I should know how to answer this question by now! There are at least several different ways. Sometimes it’s just with a word or a phrase that feels kind of weird and interesting to me. Or even a rhythm that I start to feel. Often a poem begins with the desire to address someone. Or some weird writing exercise someone gave me, or I made it up. If I haven’t written in a while, I will just sit down and stare at the page or the screen and just think, what can I do to get something started? And write a few words, that start to tell a little story or set a scene or work with some idea that’s been bothering me. No matter how bad and clunky and boring the beginning, I have learned if I stick with it something will start to happen. It doesn’t mean the poem is going to be great – usually it isn’t—but at least I’ll be writing poetry. And if I do that often enough, some poems that are worth someone else’s attention will eventually appear.
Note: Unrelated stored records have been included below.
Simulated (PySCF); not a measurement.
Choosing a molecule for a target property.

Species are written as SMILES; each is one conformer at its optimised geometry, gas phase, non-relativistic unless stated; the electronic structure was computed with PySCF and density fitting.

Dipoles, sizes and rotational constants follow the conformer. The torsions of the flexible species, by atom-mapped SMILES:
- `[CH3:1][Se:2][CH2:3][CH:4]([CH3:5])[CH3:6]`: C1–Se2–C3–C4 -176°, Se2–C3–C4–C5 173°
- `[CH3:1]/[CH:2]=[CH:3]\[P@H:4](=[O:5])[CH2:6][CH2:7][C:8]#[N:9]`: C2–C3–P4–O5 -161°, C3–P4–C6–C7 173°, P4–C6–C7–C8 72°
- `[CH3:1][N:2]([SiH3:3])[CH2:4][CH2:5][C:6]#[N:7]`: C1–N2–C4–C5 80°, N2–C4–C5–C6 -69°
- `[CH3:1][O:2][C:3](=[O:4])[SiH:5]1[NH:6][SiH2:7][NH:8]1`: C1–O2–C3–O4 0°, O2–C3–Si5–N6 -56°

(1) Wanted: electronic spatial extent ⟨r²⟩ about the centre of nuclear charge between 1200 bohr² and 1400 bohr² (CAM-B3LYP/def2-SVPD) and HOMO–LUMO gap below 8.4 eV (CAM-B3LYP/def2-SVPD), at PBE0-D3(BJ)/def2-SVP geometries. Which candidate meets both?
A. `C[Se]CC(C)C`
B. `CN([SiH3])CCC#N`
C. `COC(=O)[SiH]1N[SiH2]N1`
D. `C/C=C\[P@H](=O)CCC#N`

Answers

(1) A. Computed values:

— What is your understanding of the role art plays in the creation or manufacturing of history, meaning the memorialization of events, ideas, and feelings beyond their initial quickening? Is the “past” always a presence on the page?

I like the phrase “the manufacturing of history,” even if it feels a bit relativistic. It’s probably old fashioned of me but I think history isn’t just created. It’s shaped, and responded to, and, yes, also manipulated, as choices are made about what is and is not significant. And of course art, and poetry, participates in that shaping.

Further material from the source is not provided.